President Trump’s nominee to head the Cabinet-level Small Business Administration, former pro-wrestling industry executive Linda McMahon, on Tuesday disavowed an earlier flirtation with a 2010 Obama administration proposal to merge that agency into the Commerce Department.
At a confirmation hearing of the Senate Small Business and Entrepreneurship Committee, McMahon emphasized her background and ambitions to be a job creator since her unsuccessful 2010 and 2012 campaigns for U.S. Senate.
“In my travels throughout Connecticut in 2010 and 2012, I met with more than 500 small business owners, touring their shops, restaurants, offices and factories and sharing ideas during roundtable discussions. Job growth was a pillar of my campaign, and because small businesses are responsible for half of all private-sector jobs and the majority of new jobs, they were my focus,” she said.
McMahon said she also has promoted female entrepreneurship as co-founder and CEO of a startup Women's Leadership LIVE.
Sen. Jeanne Shaheen, D-N.H., asked her to clarify a position she took during the 2010 campaign on merging the SBA with the Commerce Department, saying the proposal had “become a major concern for businesses in my home state who believe their voice is already not loud enough.”
MaMahon said she had read Government Accountability Office lists for reducing duplicative programs, and knew that Obama was looking to merge some agencies. “I wasn’t focused on SBA or Commerce. I was focused on the concept of merging agencies or reducing duplicative programs so that we could reduce those costs,” she said. “I am a firm believer that SBA needs to be a stand-alone agency and I’m very proud President Trump has kept it as a Cabinet post.”
The 2010 Obama plan was billed as creating a new department “with a laser-like focus on helping businesses create jobs,” according to an OMB official at the time. The president would have one chief executive officer to ask about program effectiveness and foment a “greater sense of accountability” while facilitating a “whole of government” approach to trade policy.

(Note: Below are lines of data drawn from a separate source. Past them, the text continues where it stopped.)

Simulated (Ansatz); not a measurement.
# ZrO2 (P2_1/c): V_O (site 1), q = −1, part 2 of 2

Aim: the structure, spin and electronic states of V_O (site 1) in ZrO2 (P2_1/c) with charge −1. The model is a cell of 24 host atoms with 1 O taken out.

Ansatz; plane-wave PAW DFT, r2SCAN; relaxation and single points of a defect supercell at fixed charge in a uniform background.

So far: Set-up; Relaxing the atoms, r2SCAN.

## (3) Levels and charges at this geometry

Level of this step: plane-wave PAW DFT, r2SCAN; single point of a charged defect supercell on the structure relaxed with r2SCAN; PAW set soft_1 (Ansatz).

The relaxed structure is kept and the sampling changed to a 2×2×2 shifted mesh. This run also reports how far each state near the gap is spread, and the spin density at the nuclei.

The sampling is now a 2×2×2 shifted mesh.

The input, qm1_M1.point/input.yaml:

These would have included core business and trade components of the Commerce Department, the Small Business Administration, the Office of the U.S. Trade Representative, the Export-Import Bank, the Overseas Private Investment Corporation and the U.S. Trade and Development Agency. But that reorganization never gained traction in the Republican Congress.
The National Small Business Association on Tuesday urged the Senate to approve McMahon’s nomination. “We look forward to working with Mrs. McMahon throughout the confirmation process and beyond,” stated NSBA Chairman Pedro Alfonso of Dynamic Concepts Inc. “Our members routinely vote for tax reform, regulatory restraint and access to capital as top priorities—all issues for which Mrs. McMahon expressed a keen understanding during her hearing.”